Pulitzer-winning LBJ biographer gives talk

By Rebekah Lin | October 30, 2003

Biographer Robert A. Caro, winner of two Pulitzer Prizes, came to Hopkins last Thursday night to discuss "Power and Politics," in an installment of the George Huntington Williams Memorial Lecture series.

The Lecture, created by an endowment in the memory of George Huntington Williams, is meant to be given by a public figure, addressing a broad range of topics.

Past speakers have included Secretary General of the U.N. Kurt Waldheim, Archbishop Desmond Tutu of South Africa, and former President of the Russian Federation Boris Yeltsin.

Caro's Pulitzer Prizes were received in recognition of two biographies that he has written; The Power Broker: Robert Moses and the Fall of New York, and Master of the Senate, part of a series called The Years of Lyndon Johnson.

The focus of Caro's speech Thursday night was the ways in which Johnson was able to use the sheer force of his personality to attain vast amounts of power in the senate. Johnson, the youngest man to become majority leader, was able to balance influence and fear, personality and power.

Caro's point was that Johnson was often ruthless in his tactics, and completely dominated the Senate in his time there. Caro described Johnson as animated, intimidating, and powerful, and said he forced through legislation that never would have passed had he not been there. In Caro's mind, during the six years that Johnson led the Senate, the Senate worked better than it had since the days of Webster, Clay and Calhoun.

Before Johnson, it had been said that the Senate could never be led, that no one would ever be able to have that much control or influence.

Yet Caro recounted countless stories that he had discovered of instances of Johnson using his personality to get a bill passed or to change someone's vote. He told when Johnson, after interrogating a fellow member of the Senate, went up to him afterwards to make sure that they were still friends.

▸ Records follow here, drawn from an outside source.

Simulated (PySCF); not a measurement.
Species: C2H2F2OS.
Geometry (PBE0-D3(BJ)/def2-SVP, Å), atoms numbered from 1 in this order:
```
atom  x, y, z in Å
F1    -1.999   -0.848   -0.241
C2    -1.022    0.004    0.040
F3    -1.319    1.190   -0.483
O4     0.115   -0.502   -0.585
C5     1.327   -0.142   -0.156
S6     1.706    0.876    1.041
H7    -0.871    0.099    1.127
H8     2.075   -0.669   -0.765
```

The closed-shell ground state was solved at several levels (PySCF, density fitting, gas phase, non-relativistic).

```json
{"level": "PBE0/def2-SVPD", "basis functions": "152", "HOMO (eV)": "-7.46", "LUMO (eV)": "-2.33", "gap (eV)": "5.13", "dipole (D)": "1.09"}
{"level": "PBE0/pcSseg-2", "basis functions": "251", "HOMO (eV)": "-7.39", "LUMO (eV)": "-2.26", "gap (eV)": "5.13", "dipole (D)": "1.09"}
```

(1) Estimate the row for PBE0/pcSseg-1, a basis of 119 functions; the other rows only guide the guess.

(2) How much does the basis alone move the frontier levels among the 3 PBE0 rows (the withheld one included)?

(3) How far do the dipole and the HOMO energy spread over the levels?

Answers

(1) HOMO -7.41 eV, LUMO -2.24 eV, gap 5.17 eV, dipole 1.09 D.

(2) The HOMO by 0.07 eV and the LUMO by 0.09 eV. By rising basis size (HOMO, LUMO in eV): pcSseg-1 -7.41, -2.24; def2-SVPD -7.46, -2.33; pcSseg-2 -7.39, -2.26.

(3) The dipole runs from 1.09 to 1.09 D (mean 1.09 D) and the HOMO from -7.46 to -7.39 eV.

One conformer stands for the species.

Despite Caro's anecdote-packed speech, he started off by saying that he would rather write than speak and that speeches give the audience no reason to think that on its own. However he stressed the enormous effects of personality on politics, how our country would not have been the same if someone else had been leading the Senate instead of Johnson.

The biographer illustrated Johnson's political mastery and ability to know what was going on at all times, who he needed to get on his side, and how he was going to do that.

When asked in the question and answer period what he would ask Johnson now if he had ten minutes with him, Caro said he would ask Johnson about his relationship with his father.